As France's political environment becomes increasingly hostile towards Muslims, new initiatives by the community seek to make themselves heard.
Starting a platform dedicated to the question of tackling endemic Islamophobia in France, isn't without its challenges. For one, the country's political establishment won't even acknowledge the term.
At worst, the country's politicians banned the country's only organisation collecting data on rising anti-Muslim violence in the country.
That, however, hasn't stopped Rafik Chekkat, a former lawyer turned writer, activist, and animator, from starting an organisation called 'Islamophobia' aimed at being an umbrella platform of resources.
"Our objectives are multiple," says Chekkat speaking to TRT World.
"We want to provide those fighting against Islamophobia with the most complete and useful tools possible. To do this, we must grasp Islamophobia in all its dimensions: political, religious, social, economic, psychological - and deploy our discourse on all media, including podcasts, videos, and magazines, in order to reach the widest possible audience," added Chekkat.
The ambitious objectives reflect the scale of the challenge Muslims face in the country.
Most recently, the French Senate voted to ban conspicuous religious symbols in sports, a move primarily aimed at the country's Muslim women - some of whom may play sports with a headscarf.
That spurred a petition by French activists to stop the controversial law. As it is, most national sports federations in the country, including the French Football Federation, forbids wearing the veil using arguments such as supposed neutrality in sport or even invoking principles of hygiene and safety.
Against this backdrop, the Muslim community's challenges are "immense", says Chekkat.
"Muslim people are hampered in their religious, social, economic and political life," says Chekkat adding, "mosques, humanitarian or rights associations, schools, publishers, sports clubs or even simple snack bars are subject to dissolution or closure procedures every week."
French President Emmanuel Macron over the past few years has incrementally ratcheted up his government's anti-Muslim policies, which has included the closure of Muslim schools, mosques, Islamic charities, organisations monitoring Islamophobia, publishing houses, and even pressuring mosques to sign a charter that forbids talking about discrimination and racism faced by the community.

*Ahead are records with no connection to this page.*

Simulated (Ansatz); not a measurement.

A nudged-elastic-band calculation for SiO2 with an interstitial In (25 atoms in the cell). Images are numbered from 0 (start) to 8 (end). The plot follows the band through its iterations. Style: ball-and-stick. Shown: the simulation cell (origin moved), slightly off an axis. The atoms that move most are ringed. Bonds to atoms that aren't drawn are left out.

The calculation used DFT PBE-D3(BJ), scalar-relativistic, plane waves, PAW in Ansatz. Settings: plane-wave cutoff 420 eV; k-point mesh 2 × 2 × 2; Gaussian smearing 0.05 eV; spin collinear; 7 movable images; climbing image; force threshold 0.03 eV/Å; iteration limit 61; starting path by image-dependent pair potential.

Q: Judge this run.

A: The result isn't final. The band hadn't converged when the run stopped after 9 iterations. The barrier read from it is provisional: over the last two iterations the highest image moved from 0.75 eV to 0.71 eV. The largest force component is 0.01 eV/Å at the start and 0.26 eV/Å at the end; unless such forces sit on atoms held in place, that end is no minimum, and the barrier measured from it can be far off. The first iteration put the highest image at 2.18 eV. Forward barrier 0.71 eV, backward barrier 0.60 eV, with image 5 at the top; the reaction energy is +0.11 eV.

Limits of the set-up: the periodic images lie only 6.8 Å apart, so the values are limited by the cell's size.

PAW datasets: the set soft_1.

"The motivations for such repression is clear," says Chekkat, and the aim ultimately is "to sanction any Muslim discourse that is directly critical of the ongoing attempt to neutralise the public space."
"Any question relating to Islam in France is thus the subject of immediate politicisation… under the guise of the fight against political Islam."
In December of last year, the French government announced that it would seek to dissolve the state-backed French Council of Muslim Worship (CFCM) created almost 20 years ago.
Macron's right-wing Interior Minister Gerald Darmanin wants the new body to remain uninfluenced by foreign governments and to show an active commitment to the state ideology of secularism.
The upcoming presidential elections to be held in April also threaten to be a bruising ordeal for the country's Muslim population.
"The presidential election is an opportunity for a headlong rush into racist, and security escalation," by the country's politicians seeking to show they are tough on Islam and Muslims says Chekkat.
One of the country's most outspoken and right-wing presidential candidates, Eric Zemmour, recently spoke in front of one of the country's leading police unions that France is in the midst of a civilisational struggle with Islam and Muslims.
"There are two civilisations, and they cannot coexist peacefully. There must be a civilisation that imposes itself on everyone, and it is ours that must prevail," Zemmour said.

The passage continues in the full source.